Section A (again)[1]
How often do you hear “one thing leads to another” or it’s slightly cruder version “it’s just one damned thing after another!” That’s the way life seems: we just have to deal with one challenge or opportunity after another and hope our planning and preparation are sound enough to handle it.
The problem, of course, is that it’s not really the way life works today in the Connected Age. All too often, it’s really a bunch of “damned things” all happening at the same time!
Life in America is really about dealing with a lot of things that not only appear to happen at the same time, but also the many things that interact with each other. These interactions typically affect the outcomes of the other events that happen – some scientists call that complexity.
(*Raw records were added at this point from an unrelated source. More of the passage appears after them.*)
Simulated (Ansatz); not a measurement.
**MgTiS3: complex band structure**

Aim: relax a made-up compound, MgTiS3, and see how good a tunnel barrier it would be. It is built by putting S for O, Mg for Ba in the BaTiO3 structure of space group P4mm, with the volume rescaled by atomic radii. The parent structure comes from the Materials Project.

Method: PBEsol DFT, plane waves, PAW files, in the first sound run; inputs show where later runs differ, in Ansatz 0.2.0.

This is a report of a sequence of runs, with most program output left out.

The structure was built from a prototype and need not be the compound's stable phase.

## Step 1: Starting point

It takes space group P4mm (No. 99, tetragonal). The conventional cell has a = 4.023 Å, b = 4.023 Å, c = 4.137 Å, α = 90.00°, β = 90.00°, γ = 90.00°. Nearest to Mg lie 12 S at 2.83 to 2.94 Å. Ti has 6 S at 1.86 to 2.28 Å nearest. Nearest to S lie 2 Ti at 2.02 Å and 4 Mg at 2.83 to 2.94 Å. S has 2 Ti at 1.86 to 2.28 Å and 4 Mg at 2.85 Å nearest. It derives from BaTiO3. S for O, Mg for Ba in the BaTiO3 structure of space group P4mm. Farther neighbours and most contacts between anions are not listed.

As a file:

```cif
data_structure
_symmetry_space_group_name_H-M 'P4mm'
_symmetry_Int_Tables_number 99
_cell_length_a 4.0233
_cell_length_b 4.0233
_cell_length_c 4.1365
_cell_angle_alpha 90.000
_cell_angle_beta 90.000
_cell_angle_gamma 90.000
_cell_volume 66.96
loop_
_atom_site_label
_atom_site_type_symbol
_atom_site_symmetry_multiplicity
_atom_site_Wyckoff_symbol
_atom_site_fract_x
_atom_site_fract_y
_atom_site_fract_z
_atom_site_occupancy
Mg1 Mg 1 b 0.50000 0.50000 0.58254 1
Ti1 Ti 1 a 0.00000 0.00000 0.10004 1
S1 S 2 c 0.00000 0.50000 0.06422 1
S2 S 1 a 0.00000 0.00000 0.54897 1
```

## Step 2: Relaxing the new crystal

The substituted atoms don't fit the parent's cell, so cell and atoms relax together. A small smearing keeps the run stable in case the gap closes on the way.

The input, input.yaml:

Whatever you call it, it makes anticipation and prediction pretty tough. That’s probably why Yogi Berra said that prediction is always tough, particularly when it’s about the future. Interaction of these “damned things” make it hard to understand what’s happening and what it means for the future. Nowhere is that truer than in trying to understand how people and ecosystems interact and what the consequences will be.
And, the modified “old adage” is really true when we try to understand how our environment and the infrastructure we’ve designed should work together. The intersection of the environment and our infrastructure in America is its own ecosystem. This merged ecosystem is perhaps the most potentially productive “system of systems” we have for progress in America: Mother Nature provides the one, and we provide the other.
Sustaining the Platform: Balance
This next topic in the FAPTICA platform deals with one of the richest and most difficult interactions we have to face in modern times: the interaction of our environment and our American infrastructure, as well as what it means to our quality of life and our future as a nation.
Just think about it: America is a complex ecosystem of diverse, interacting parts…it’s truly a lot of things all happening at the same time. An ecosystem works because it has interdependent parts that actually get along with each other well enough to produce growth and sustainment, even in the face of apparently simultaneous and self-serving actions.
Life works like that in culture, politics and families, too. As Americans, however, we’re failing more and more to get our “parts” working together enough to survive and grow. Good growth requires balance.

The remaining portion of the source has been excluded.